Dive Brief:
- Salary history alone can not be used to justify pay gaps between men and women, the full 9th U.S. Circuit Court of Appeals ruled April 9 (Rizo v. Yovino, No. 16-15372).
- A three-judge panel reached the opposite conclusion in the case last year but upon rehearing en banc, the court determined that "prior salary alone or in combination with other factors cannot justify a wage differential."
- "To hold otherwise—to allow employers to capitalize on the persistence of the wage gap and perpetuate that gap ad infinitum—would be contrary to the text and history of the Equal Pay Act," the court explained, "and would vitiate the very purpose for which the Act stands."
Dive Insight:
The court took up the question in response to an employer's defense to an Equal Pay Act claim. The employer acknowledged that it paid a female employee less than her male colleagues for the same work, but argued that its decision was based on past pay, not sex.
The law allows for differences in pay if they're based on, among other things, "any other factor other than sex." The employer in Rizo argued that that phrase encompasses past pay, but the court was not persuaded. "We conclude, unhesitatingly, that 'any other factor other than sex' is limited to legitimate, job-related factors such as a prospective employee’s experience, educational background, ability, or prior job performance," it said.
The court went to to explain that it believed it "inconceivable" that Congress, in a law designed to eliminate sex-based wage disparities, would create an exception for basing new hires’ salaries on those disparities — "disparities that Congress declared are not only related to sex but caused by sex."

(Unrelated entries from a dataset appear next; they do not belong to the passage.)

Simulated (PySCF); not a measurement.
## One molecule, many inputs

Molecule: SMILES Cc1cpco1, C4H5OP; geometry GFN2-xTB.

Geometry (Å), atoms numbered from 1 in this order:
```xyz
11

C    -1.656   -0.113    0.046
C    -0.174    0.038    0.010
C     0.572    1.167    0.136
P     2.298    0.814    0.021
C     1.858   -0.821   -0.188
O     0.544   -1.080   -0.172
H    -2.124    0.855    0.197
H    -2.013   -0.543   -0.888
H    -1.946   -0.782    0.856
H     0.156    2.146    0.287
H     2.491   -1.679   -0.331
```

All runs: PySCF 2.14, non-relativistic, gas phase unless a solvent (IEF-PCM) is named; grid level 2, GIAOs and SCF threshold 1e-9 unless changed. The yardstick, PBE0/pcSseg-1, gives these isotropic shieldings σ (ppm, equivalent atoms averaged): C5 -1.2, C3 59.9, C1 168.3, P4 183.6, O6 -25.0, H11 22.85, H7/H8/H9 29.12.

The court's opinion in Rizo means that employers in its jurisdiction — Alaska, Arizona, California, Hawaii, Idaho, Montana, Nevada, Oregon and Washington — cannot defend equal pay claims by showing that an employee's pay was based on his or her prior salary.
The ruling comes as states and cities are adopting laws that prohibit employers from asking about salary history in the first place. And some, like California, prohibit employers from using that information to set pay, even if an applicant volunteers it.